Sunday, September 28, 2008

Self-reflection

Not sure why I am posting this.  I wrote it in a fit of self reflection brought on, I think, by a question my ex-husband's current wife asked about what I remember about a disastrous co-ministry my ex and I had many years ago.  I've thought this and talked of it for a while but I haven't put it to paper (virtual tho it may be) 'til now.  A fit of honesty can be good for the soul.

I went into the Christian ministry as a ‘fuck you’ to the religious tradition in which I grew up; a tradition that told me women were second class citizens, required to subjugate themselves to men. 

For all their limitations and the difficulties in our relationship, I saw my mother and grandmother put a roof over our heads and food on our table every day of every year without the assistance of a man.  I saw women come to church every week knowing that their husbands were waiting to beat the shit out of them when they got home because the husbands forbade them to go.  These were damn strong women.  And while I now may not share their beliefs I have to respect their strength. 

These women were no second class citizens.  They were under no obligation to subject themselves to abusive asshole husbands.  They came to church for comfort and relief, yet they had no voice in a system that said only men had the right to speak; only men had the right to decide; only men had authority given by God over matters of the home and the church. 

When I was 12 I asked my pastor if he would rather see a church close for want of a pastor or have a woman as pastor.  He would prefer the church close.  This was crap.  As were the visiting preachers with their flow charts of ‘God’s Order for the Family’ with God as the head, Men next, and women and children together on the same bottom rung.  More bullshit.  More anger to fuel me.

I rebelled in the way I knew would piss them off the most.  I signed up for seminary with the intention of becoming an ordained minister. 

I graduated seminary cum laude.  I had a baby in the middle of my studies and appalled male classmates by discreetly but unashamedly nursing her in classes where I was one of only a handful of women.  I was a campus leader and agitator for the inclusion of women the great boys’ club of the church.  I was ordained in the denomination of my choice. 

I was serving as superintendent of the church’s Sunday School when I started school.  One of the church's 'ministries' was to provide financial assistance to male seminarians. Their response to me was to inform me that I was no longer fit to have influence over the souls of the children since I was willfully and disobediently overturning God’s order. 

Needless to say my future relations with that church were rocky.  One of my greatest personal victories, as I defined 'victory' at the time, in this battle occurred when the church invited my then husband to preach on one of the weeks the pastor was on vacation.  My mother, respected though no longer allowed to serve on a church board or committee on account of her being a woman and divorced and all and having no man under whose authority to operate, insisted that my husband would do no such thing unless I was invited to preach the next week.  Surprisingly they caved and I preached from a pulpit to which, I was still officially denied access.

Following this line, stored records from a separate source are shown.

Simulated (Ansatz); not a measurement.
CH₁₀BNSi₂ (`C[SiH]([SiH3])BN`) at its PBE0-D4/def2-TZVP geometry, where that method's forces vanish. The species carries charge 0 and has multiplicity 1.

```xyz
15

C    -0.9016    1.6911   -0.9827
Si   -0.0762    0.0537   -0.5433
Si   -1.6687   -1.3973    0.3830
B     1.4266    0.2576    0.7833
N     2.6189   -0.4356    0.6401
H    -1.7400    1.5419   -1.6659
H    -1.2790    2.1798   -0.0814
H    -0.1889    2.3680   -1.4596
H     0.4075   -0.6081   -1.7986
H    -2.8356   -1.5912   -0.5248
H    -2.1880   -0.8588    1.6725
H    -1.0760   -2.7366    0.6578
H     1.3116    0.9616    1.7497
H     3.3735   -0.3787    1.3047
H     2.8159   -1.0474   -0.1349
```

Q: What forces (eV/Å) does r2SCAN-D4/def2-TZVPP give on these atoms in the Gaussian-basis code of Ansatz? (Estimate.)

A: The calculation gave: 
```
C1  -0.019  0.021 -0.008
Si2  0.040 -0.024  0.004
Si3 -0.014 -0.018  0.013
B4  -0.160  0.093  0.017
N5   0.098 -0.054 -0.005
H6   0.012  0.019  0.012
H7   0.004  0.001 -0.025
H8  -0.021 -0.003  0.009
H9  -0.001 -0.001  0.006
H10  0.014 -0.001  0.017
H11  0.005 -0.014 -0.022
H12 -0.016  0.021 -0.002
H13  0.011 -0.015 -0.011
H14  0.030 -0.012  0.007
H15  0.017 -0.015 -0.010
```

 So I did it.  I accomplished my great ‘fuck you’.  I was good at doing the minister thing.  Congregations liked me and respected me.  And I was a phony.  Not only was I there for the entirely wrong reasons, a personal kiss-off to a tradition I abhorred,  I wasn’t sure that I believed what I was saying from the pulpit I had bullied my way into.

The end came in, as they say, the middle of success.  I was serving as associate pastor of a moderately sized church.  I did lots of counseling, a fair amount of preaching and married and buried a number of church folk.  People trusted me.  I stood up for the youth of the church, insisting they not be treated as mere children.  I led well attended and well received bible studies.  I served on statewide and national denominational committees.  I was a great package.  But I no longer believed any of it.  And I played the part, week after week, month after month.

Until I got the letter.  It was anonymous, slipped into my church mail slot on an ordinary day.  It was a plea simply for me to pray for the writer.  About what he/she didn’t say.  He/she did say that the strength of my faith was evident and he/she knew that if I prayed God would surely listen. 

Whoever the writer, whatever their sincerity, it suddenly hit me that while I didn’t take myself all that seriously in my role as minister, other people did and I had absolutely no right to do what I was doing to them.  I had no right to allow them to trust in an illusion.  I had no right. 

So I left.  At the time I said it was because I needed a job with health benefits since my husband had been laid off.  However true that was, it was not the whole truth.  I could no longer sell my soul to the church.  I could no longer maintain my personal integrity and my position in the church.  I had said ‘fuck you’ to a religious tradition.  Big deal.  I was miserable playing a role, lying to myself and to the people who looked to me for truth. 

So now, many years later, I am a reasonably happy agnostic, trying to live not for Heaven but for the day, the moment; for this life and not the next; trying to do good where I can and not do harm when I can help it.  And it feels right to define my life for myself and not as a fuck off to a magical way of thinking.

1 comment:

Becki said...

Wow- I never knew that about you. I'm glad to know that you've reached a point where you feel more comfortable and honest with yourself spiritually and intellectually though. Keep it up!

I love you and give my love to my Dad as well!